Martin Berg's wife, Cecilia, disappeared years ago. His memories of their carefree college days seem ever out-of-reach, and the intellectual curiosities that once made him the object of her desire have given way to mid-life uncertainty. The methodical and quiet life he’s made for himself and his adult children couldn’t be further from the one he dreamed of in his youth, when the manuscripts lying around his apartment were flush with promise and the ailing publishing house he runs was still new. Perhaps nothing reminds Martin of these failures more than his friend Gustav Becker, a wildly successful painter who’s returned to Gothenburg on the eve of his career-defining retrospective.
Gustav, meanwhile, is hurting too. His obsession with Cecilia’s inexplicable disappearance had made his art hagiographic, fixated on her image. When posters for Gustav’s retrospective plaster Cecilia’s face on major billboards across the city, Martin’s daughter Rakel learns a haunting fact that points toward her mother’s whereabouts. She and her brother chase this clue across time, memory, and Europe, to discover why their beloved mother abandoned her family, with the imagined hope that the question of what makes a person can ever be answered.

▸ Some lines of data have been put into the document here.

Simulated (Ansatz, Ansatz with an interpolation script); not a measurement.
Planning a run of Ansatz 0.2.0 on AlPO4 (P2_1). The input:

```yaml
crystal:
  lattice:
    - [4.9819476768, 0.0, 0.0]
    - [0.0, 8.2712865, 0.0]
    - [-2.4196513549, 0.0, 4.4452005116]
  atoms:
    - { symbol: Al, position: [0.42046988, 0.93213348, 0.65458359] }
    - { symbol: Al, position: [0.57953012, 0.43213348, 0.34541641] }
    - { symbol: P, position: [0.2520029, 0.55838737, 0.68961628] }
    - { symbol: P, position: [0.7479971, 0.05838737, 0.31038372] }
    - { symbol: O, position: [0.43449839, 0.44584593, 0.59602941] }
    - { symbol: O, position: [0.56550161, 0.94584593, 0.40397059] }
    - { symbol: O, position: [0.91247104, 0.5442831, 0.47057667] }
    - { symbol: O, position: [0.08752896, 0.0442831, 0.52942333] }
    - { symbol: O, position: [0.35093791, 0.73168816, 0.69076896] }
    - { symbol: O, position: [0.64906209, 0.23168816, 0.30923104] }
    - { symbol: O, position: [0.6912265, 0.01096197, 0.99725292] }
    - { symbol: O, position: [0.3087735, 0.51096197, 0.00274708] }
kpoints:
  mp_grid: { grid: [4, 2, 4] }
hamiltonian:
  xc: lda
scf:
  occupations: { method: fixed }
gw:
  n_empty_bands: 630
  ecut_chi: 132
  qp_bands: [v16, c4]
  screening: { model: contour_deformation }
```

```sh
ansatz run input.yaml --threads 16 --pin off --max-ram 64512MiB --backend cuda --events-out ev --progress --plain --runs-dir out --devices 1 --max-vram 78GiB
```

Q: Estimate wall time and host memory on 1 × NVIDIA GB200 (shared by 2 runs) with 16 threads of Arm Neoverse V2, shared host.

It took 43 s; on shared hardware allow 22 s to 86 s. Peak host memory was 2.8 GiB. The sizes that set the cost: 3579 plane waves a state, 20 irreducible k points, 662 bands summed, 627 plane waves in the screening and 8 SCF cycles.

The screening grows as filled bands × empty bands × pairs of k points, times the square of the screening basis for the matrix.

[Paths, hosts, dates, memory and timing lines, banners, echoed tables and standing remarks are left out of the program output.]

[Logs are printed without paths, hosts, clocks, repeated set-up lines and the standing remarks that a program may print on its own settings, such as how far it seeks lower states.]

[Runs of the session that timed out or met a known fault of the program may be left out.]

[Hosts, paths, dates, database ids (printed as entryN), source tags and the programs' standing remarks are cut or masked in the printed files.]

COLLECTED WORKS, a major hit in Sweden, sold over 100,000 copies in its first year in print, instantly making Lydia Sandgren a literary sensation. Winner of the 2020 August Prize for Fiction, the novel is set to publish in 17 territories.
PUBLISHERS WEEKLY
Sandgren debuts with a sweeping and complex drama of family, art, and sacrifice. Martin Berg and his two children live in contemporary Gothenburg, Sweden, haunted by the loss of Martin's wife Cecilia, who disappeared after defending her PhD thesis in 1997. In the years since, Martin has worked at a niche publishing house, and his oldest child, Rakel, now 24, has grown up to resemble her mother and likewise to be serious, hyperdisciplined, and drawn to difficult academic work. Before the narrative locks in on the circumstances around Cecilia's disappearance, Sandgren takes a long detour into Martin's middle-class childhood, and how his life was changed after meeting the "fragile" and "unkempt" Gustav Becker. Their high school friendship, described in all its vagaries and nuance over the course of the book, is defined by their shared interest in creating art: Martin wants to write a novel, and Gustav wants to paint. When Martin meets Cecilia, Gustav is included in the relationship rather than left behind, and as Gustav's star rises, his most successful paintings turn out to be portraits of Cecilia. Sandgren keeps up the intrigue as Rakel learns more about Gustav and Cecilia; and she brings a wry sense of humor to her portrayal of Martin, noting about his wistfulness that he'll never be "remarkably young again." Readers will be captivated.